This exhibition will be opening later this summer.
Ground Floor
Jeffrey E. Gundlach Building
Clyfford Still, the iconic and enigmatic painter, once avowed of his abstractions: “These are not paintings in the usual sense; they are life and death merging in fearful union.” In 1957, the Albright Art Gallery (now the Buffalo AKG Art Museum) acquired its first painting by Still (American, 1904–1980). In the years that followed, then-Director Gordon Smith and Chairman of the Board, Seymour H. Knox, Jr. developed a unique relationship with the visionary artist whose early innovations in abstraction had helped pave the way for the Abstract Expressionist movement. Smith invited Still to select the works and oversee the installation of his first museum survey exhibition, Paintings by Clyfford Still, which opened two years later in 1959. Through the artist’s correspondence with Smith and numerous visits to Buffalo, Still became convinced that the museum should permanently house a major group of his works, and in 1964 he donated thirty-one canvases dating from 1937 to 1963, which span experimental early abstractions influenced by surrealism to examples of his increasingly spare late style.
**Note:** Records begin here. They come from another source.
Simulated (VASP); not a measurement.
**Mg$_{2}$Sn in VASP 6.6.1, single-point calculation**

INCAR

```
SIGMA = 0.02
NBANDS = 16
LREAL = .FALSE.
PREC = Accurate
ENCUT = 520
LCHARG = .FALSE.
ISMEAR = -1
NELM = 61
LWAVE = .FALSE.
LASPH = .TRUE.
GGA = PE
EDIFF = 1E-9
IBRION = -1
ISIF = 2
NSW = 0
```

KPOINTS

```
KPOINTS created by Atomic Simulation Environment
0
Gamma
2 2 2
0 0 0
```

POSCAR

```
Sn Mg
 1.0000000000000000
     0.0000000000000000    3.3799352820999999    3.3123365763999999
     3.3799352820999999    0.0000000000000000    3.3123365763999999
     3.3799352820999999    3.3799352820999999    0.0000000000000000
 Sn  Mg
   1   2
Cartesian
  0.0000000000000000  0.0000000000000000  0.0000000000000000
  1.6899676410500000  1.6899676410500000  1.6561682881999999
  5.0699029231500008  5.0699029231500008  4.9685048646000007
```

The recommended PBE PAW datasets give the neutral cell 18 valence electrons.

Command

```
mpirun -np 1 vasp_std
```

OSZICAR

Still’s trust in Buffalo made it the preeminent place in which to experience his works as a group rather than singly, illustrating the evolution of his career. (This honor the Buffalo AKG now shares with Denver's Clyfford Still Museum, founded in 2011.) The inaugural installation of the new Buffalo AKG Art Museum is a time to recognize the extraordinary debt the museum and its community owe to the artists in the Collection who have entrusted or have allowed their work to be entrusted to our care. This exhibition includes all thirty-three of the museum’s paintings by Still alongside documentation of Still’s relationship with Buffalo from the museum’s archives. After this exhibition, a smaller selection of Still’s works will always be found in the context of the museum’s permanent collection in a dedicated gallery.